Pakistan’s Kashmir emissaries draw a blank in Washington

October 09, 2016 02:24 am | Updated November 01, 2016 11:42 pm IST - Washington:

A Pakistani effort to drum up support on Kashmir here last week was met with a cold response from American interlocutors and opinion-makers. Pakistani parliamentarians Shazra Mansab Ali and Mushahid Hussain spoke at two think-tank events and met officials of the U.S. State Department, but their diplomatic brinkmanship that bordered on open threats to America appears to have not gone down well.

The two are among the several special envoys of the Pakistani Prime Minister on Kashmir now touring world capitals in the light of new tensions with India. They set out in unambiguous terms what Pakistan’s thinking is on its relationships with China, the U.S. and India.

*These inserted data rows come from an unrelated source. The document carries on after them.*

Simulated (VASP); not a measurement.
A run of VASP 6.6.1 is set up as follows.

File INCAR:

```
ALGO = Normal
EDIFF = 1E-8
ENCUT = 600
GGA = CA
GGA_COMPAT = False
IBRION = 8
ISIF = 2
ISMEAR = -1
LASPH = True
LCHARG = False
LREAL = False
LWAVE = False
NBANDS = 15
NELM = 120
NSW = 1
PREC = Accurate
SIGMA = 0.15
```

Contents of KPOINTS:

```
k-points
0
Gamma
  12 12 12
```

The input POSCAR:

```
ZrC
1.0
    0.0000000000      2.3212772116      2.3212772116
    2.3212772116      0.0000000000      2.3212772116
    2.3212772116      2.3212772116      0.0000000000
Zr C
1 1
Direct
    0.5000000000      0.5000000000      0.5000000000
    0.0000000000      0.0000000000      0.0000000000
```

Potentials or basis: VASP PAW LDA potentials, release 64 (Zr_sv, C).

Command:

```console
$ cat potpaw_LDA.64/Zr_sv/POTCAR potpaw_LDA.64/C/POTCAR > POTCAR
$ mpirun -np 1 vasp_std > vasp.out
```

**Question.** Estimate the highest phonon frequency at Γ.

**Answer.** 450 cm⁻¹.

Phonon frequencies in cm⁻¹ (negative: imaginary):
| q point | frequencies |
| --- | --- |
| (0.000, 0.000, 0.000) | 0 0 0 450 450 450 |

The two made the following arguments in their interactions: America is a power in decline and it does not keep its words. Therefore, Pakistan has no obligation to support America: Pakistan and China are the only two countries in the world that have a 100 percent convergence on all strategic questions that are key to both; Hillary Clinton’s 2011 intention to create a new Silk Road with India, made in a speech in Chennai, and Barack Obama’s Pivot to Asia make it clear that the U.S. is siding with India; Pakistan supports China’s claims in South China Sea “100 per cent”; Pakistan cannot be internationally isolated. It has China and Russia supporting it; There can be no peace in Afghanistan unless there is peace in Kashmir. Therefore, America must intervene; and if India wants to occupy the global high table, it has to resolve issues with Pakistan and the “ball is in Prime Minister Narendra Modi’s court”.

Road to Kabul

“Road to peace in Kabul passes through Kashmir. You cannot compartmentalise and segregate these issues. Peace in South Asia must be comprehensive,” Mr. Hussain said at an event at Stimson Center this week. It is not that Richard Olson, Special Representative for Afghanistan and Pakistan, and Peter Lavoy, Senior Director for South Asian Affairs at the National Security Council — who is the foremost policymaker for the region — are unsympathetic to this argument. The Pakistan leaders met these American officials during their stay. The Barack Obama administration has viewed South Asia as a compact, and therefore has in the past nudged the Modi government to engage Pakistan in talks, so that some common ground emerges between the two countries, including on Afghanistan.

Overstretched line

But Pakistan appears to have already overstretched this line of argument, and in its last leg, the Obama administration is highly doubtful of Pakistan’s abilities and intentions about Afghanistan.

The signals to this effect came when these American officials went to New Delhi en route to Kabul in April and met Indian officials, including National Security Adviser Ajit Doval.

“The bottom line is that Pakistan has a credibility problem in Washington, and much of the messaging of its envoys — which includes perfectly reasonable and accurate comments about Beijing’s support for Islamabad and Washington’s siding with New Delhi — will likely fall on deaf ears,” said Michael Kugelman, senior associate for South and Southeast Asia at the Woodrow Wilson Center.

A tall order

“When Pakistani envoys come to Washington to try to bring attention to Kashmir, it’s always a tall order, because of Washington’s short attention span and its fixation on a variety of foreign policy crises around the globe. But their job is even tougher now with the Obama administration winding down its term and election fever everywhere. Those are two major distractions.

They also face the reality of deepening U.S.-India relationship, which will make Washington hesitant to take public positions on Kashmir so as to avoid upsetting New Delhi.”

From a more cynical perspective, the relative weight of Kashmir in American policy discourse had been severely diminished owing to the chaos in other parts of the world. Michael Krepon, co-founder of Stimson Center and South Asia expert, asked the Pak envoys: “Kashmir is modest by comparison with many other parts. When is it so hard for the U.S. to get involved in a more helpful way in Syria, why should the U.S. get more involved in Kashmir,” Mr. Krepon, usually sympathetic to Pakistan, sought to know what are the three things Pakistan could do to improve the relations when Mr. Hussain listed three things that Indian must do.

The State Department officials repeated their comment that America’s position on Kashmir has not changed and India and Pakistan must resolve it bilaterally.